On the "Oppressed" hating the "Oppressor," and other anti-political stupidities

Comment published on New York Times online blog in response to op-ed essay, "If we silence hate speech, we silence resistance," 8/10/18:

Once again, a claim that hating "the oppressor" is justified and not the same as the hatred of the oppressed.  

Both sides get it horribly wrong when they define hatred in terms of "who" does it to whom. That is how "oppression" itself is usually defined now, and it is mistaken. If it is a matter of who, and not what, then banned can be all kinds of criticism, and not banned can be real hatreds.

Anyone remember Nazism? It was built upon hatred of a demographic group on the supposition that they were "privileged" (often true) and so "oppressors". It is a meaningless claim, and it does not help to substitute the "ruling class" as Stalinism and Maoism did. In Cambodia under the Khmer Rouge, the entire middle class was murdered under this same logic run riot.  

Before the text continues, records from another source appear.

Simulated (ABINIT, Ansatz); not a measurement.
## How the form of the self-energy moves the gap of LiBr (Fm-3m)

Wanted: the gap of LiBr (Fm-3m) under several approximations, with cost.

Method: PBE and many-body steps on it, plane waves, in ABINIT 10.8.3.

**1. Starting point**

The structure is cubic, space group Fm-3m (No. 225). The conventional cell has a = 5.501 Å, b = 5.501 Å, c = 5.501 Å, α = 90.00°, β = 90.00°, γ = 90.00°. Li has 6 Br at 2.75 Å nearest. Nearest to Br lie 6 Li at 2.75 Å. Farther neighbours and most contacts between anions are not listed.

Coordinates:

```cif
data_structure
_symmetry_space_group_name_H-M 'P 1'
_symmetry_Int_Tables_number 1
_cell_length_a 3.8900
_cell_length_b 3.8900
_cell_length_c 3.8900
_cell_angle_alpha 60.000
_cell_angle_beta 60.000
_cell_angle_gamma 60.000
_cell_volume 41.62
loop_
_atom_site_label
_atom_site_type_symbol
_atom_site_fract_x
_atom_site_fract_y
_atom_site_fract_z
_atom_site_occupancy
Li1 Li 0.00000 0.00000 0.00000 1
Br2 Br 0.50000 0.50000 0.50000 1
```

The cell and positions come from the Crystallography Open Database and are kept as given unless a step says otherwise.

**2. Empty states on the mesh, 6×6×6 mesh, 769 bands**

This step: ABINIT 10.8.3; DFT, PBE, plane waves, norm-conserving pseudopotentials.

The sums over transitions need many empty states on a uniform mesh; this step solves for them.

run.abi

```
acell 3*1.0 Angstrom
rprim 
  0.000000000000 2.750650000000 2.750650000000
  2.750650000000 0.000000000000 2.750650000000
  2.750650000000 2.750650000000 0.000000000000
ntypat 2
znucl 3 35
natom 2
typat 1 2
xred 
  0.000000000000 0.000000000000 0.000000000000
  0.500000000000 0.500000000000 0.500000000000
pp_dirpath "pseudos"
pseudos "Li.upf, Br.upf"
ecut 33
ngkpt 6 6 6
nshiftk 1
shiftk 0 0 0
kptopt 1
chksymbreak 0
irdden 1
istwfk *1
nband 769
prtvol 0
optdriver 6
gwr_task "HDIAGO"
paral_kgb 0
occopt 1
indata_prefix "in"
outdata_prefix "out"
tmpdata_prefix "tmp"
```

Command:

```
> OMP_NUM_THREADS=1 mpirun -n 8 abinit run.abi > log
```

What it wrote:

In America, most racism is black hatred of whites. This is no surprise: every kind of social pathology more affects the more vulnerable and "oppressed" themselves. Many Black people routinely think and talk about "white people" as their presumptive oppressors. (For its part, white racism is mostly driven by fears of crime.  Of course, no such fear justifies any hatred; indeed, rarely do explanations justify; different questions--and temporalities--are involved).  This blocks both strategic political unity on the liberal left, and substantive and useful social analysis.  The question is not one of blame but one of strategy: what is to be done?

Does anyone hear the word capitalism? It is oppressive to many, but is not a conspiracy of the rich. Change needs not dulling hatred but creativity.  

Liberal politics after 1968 focused on groups, and identity, pride, speech policing. Oppression equates with being offended in a managerial moralism befitting corporate quiescence.